Some of his suggestions are out of date. For example, nobody today worries about the proper usage (or pronunciation) of words like “Pall Mall.” Unless you are a 90 year old man wanting some cigarettes, you have probably never said this word.

Nonetheless, there are valuable rules and suggestions to which you should adhere:

alternate/alternative: alternate suggests “first one, then another.” Alternative suggests another possibility.1

And: it does more than link sentences together. Contrary to old wives’ tales, one may certainly start a sentence with “and.” And if one does start a sentence like so, it can have a stylistic impact.2

As to: don’t ever use it.

Because: Do not start a sentence with “The reason….and then insert because.” Even worse, never say, “Just because.” Rather, “Practice saying ‘He smashed the car because….”3

Convince: You are “convinced of” something, not “convinced to.”4

Gerunds: use the possessive case before a gerund.

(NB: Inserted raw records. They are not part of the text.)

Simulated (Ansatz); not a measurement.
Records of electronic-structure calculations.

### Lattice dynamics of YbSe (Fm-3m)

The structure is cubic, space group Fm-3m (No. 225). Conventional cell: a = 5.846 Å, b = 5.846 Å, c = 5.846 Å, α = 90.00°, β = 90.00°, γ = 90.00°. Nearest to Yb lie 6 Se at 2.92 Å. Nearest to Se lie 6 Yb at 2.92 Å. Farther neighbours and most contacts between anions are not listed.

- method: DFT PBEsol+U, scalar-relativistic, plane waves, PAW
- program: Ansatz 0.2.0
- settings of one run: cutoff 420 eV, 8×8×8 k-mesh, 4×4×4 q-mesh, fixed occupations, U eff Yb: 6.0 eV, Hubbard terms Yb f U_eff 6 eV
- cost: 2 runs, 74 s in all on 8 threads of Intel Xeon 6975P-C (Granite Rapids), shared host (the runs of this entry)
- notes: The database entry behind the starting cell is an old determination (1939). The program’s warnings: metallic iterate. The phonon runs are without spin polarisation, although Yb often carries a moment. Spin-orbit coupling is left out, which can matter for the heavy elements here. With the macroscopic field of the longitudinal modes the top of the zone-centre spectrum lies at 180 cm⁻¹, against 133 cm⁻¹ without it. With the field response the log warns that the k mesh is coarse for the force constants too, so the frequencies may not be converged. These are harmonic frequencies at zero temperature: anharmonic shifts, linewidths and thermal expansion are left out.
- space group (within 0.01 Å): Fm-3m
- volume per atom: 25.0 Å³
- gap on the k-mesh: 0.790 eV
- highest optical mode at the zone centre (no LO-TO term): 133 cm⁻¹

Having said that: do not say that. Use “even so” or “nevertheless.”5

Hopefully: When someone says or writes, ‘Hopefully, the plan will be in operation….,” we know immediately that we are dealing with a dimwit at best.”6

However: use at the beginning of a sentence. It is not wrong to use it elsewhere, but the word always throws an emphasis on the preceding word.7

Medieval: “To pronounce in three syllables as ‘medd-eval’ or ‘mee-deeval’ in an infallible sign of fundamental illiteracy.”8

Prepositions: you can use them at the end of a sentence. As Amis notes, “The power of saying…People worth talking to instead of People with whom it is worth while to talk is not one to be lightly surrendered.”9

Shall/Will: Shall denotes futurity; will denotes intention.10

-t: Do not pronounce the “t” in words like “often” and “postpone.” As Amis notes, “But some good people, afraid they may be suspected of not knowing how to spell, say the ‘t.”11


“In his heart, and however he may vote, no Englishman readily allows linguistic equality to an American.”12

“Thus Wordsworth, in the Immortality Ode at least, was some kind of deist; the Archbishop of Canterbury is presumably a theist, or is paid to be.”13


I do have one minor criticism. Amis occasionally critiques a certain usage without telling the reader what the correct usage is, often when it is not self-evident.


1. Amis, 7.
2. Ibid, 14.
3. Ibid, 22.
4. Ibid, 36.
5. Ibid, 95.
6. Ibid, 158.
7. Ibid, 98.
8. Ibid, 132.
9. Ibid, 166.
10. Ibid, 204.
11. Ibid, 172.
12. Ibid, 9.
13. Ibid, 42.


Staff member
Medieval: “To pronounce in three syllables as ‘medd-eval’ or ‘mee-deeval’ in an infallible sign of fundamental illiteracy.”
Painful to be called out. I looked it up in my 1928 Webster’s and it showed four syllables.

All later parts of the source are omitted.